I’ll continue to add code, scripts, data, links, or other useful items for researchers to this page over time. Code and programs are provided as-is. Always back up your data.

Weibo Data Collection

If you’re interested in using the Weibo API to collect your own data, see the documentation (Chinese).

For the actual script which I have relied on to collect my data sample, you can view the GWU Gelman Library Scholarly Technology Group’s relevant Github page here. As that page notes, you will need your own account, API key, etc. from Weibo. Thanks again to Dan Chudnov with the STG for his help on this project.

PDF Extraction Routine

This is a small Python script which I wrote for handling text in PDF files. It’s designed to be run from a Linux command line. It will automatically extract the raw text from any PDF files in the target directory and save their content into new, individual .txt files, but can also be used to combine multiple files’ text into a single, large new text file. I use this to convert media articles in bulk so that I can analyze them using other software.

Please see instructions within the file itself for usage and options. Download by clicking here.

What I Use

In the course of grad school, I’ve found a set of software applications that have been critical to my research work. Below are a few recommendations based on my own experience, presented in the hope of saving others time and effort. Everything’s free unless otherwise noted.
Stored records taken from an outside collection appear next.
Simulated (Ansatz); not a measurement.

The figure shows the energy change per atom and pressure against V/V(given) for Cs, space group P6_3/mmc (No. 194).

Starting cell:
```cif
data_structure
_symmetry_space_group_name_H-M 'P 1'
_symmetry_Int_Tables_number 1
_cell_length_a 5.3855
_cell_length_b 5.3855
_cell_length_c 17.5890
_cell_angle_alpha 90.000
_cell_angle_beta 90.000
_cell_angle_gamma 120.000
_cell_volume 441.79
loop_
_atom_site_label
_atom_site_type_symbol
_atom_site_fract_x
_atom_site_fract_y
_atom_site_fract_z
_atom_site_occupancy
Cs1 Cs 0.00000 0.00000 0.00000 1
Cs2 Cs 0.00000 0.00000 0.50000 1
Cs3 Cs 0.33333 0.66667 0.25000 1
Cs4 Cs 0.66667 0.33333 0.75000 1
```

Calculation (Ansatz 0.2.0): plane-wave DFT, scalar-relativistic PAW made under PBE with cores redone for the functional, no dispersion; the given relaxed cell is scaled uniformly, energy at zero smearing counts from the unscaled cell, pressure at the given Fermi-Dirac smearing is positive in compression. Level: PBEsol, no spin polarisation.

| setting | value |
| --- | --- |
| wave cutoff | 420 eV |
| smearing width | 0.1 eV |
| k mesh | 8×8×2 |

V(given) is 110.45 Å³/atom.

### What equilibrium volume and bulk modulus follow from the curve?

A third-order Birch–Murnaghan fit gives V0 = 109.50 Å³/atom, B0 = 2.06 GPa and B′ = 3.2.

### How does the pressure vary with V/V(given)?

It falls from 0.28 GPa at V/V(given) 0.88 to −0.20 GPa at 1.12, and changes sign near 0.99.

  • Note-taking: Microsoft OneNote
    This excellent cross-platform program lets you take notes free-form. Advantages include an extremely flexible system for manual organization, search with various scopes, and more advanced things like searching within audio voice recordings or handwriting recognition for tablets. Absolutely essential.
  • Reference Management: Zotero
    There are many reference management products. In my opinion, Zotero is the easiest for general use. You can use it in the browser or as a regular desktop program. The desktop client syncs using a free account (only if you want to), keeping all of your computers up to date.
  • Text Manipulation: Notepad++
    Working with text data can call for some specialized tools. Have you ever tried to open a file with hundreds of thousands of lines? Wanted to find and replace across multiple documents simultaneously? Notepad++ does that and a lot more while remaining very lightweight.
  • Scripting Language: Python
    For smaller jobs, it just doesn’t get much easier than Python. I’m hardly an expert, but invest a few days with a solid tutorial or online class and you’ll be coding up all sorts of handy things in no time. A great place to start if you’re totally new to programming or computer-aided analysis.